From Turkish Delights to blinis and biscotti, these bite-sized festive recipes are inspired by books
We’re a bunch of bookworms here at hush HQ. And now that we’ll be spending even more time indoors this winter, the prospect of getting lost in a brilliant book for a few hours has never sounded so appealing. The literary scenes we’re most enthralled by? Ones involving food, of course.
It’s something we have in common with food writer Kate Young. Back in 2014, Kate launched The Little Library Café, her blog where she posted creative recipes for the fictional food found in her favourite books.
Her first recipe was a recreation of the treacle tart that Harry Potter devours during a feast at Hogwarts (a fine choice, we might add) and she went on to read, cook and write regularly. A year later, her blog was picked up by The Guardian and, in autumn 2017, her first recipe book, The Little Library Cookbook, was published.
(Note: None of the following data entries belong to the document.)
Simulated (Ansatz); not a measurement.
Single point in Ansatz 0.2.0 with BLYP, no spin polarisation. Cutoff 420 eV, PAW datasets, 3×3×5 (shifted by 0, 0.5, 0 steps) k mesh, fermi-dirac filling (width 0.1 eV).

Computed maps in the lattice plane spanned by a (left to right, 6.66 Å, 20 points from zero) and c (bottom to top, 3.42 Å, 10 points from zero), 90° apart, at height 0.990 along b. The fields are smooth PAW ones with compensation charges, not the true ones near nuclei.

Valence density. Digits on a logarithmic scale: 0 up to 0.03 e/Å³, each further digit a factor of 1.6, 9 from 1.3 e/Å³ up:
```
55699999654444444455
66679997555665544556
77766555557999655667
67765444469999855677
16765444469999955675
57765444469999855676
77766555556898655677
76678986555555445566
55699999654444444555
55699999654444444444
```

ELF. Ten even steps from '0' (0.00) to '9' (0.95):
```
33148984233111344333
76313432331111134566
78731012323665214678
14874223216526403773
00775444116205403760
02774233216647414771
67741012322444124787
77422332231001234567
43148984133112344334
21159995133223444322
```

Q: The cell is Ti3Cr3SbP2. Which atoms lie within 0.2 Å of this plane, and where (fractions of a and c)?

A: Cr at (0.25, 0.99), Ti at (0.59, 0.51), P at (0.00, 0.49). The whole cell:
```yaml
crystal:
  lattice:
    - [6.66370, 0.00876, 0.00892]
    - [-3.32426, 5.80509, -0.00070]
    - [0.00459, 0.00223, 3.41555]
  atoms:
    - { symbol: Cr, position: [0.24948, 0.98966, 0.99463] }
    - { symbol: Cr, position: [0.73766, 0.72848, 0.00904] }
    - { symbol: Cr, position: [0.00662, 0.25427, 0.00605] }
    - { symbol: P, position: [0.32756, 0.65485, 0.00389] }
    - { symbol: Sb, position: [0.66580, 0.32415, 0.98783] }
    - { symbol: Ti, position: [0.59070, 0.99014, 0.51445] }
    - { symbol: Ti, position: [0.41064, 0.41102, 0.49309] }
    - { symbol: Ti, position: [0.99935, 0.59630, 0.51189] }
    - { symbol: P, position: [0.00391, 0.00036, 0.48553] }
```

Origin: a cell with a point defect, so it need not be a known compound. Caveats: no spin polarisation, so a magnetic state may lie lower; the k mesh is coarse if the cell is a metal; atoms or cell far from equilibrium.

From a Victoria sponge inspired by Jane Austen’s Emma to a recreation of the Jollof rice in Chimamanda Ngozi Adichie’s Americanah, Kate’s literary-focussed recipes have now won her a legion of fans – and several book deals.
This month sees the release of her third cookbook, The Little Library Christmas, which features over 50 recipe ideas accompanied by the literary passages that inspired them. These pages are filled with the food and stories designed to capture the magic of the festive season.
“Like so many Christmas traditions – hanging stockings, dressing the tree, making gingerbread houses – there is an unmistakably childlike joy intrinsic in the celebration of these scenes,” says Kate. “There is something truly magical about Christmas that invites us to shelve our cynicism, to lean into the joy, to find reasons to celebrate.”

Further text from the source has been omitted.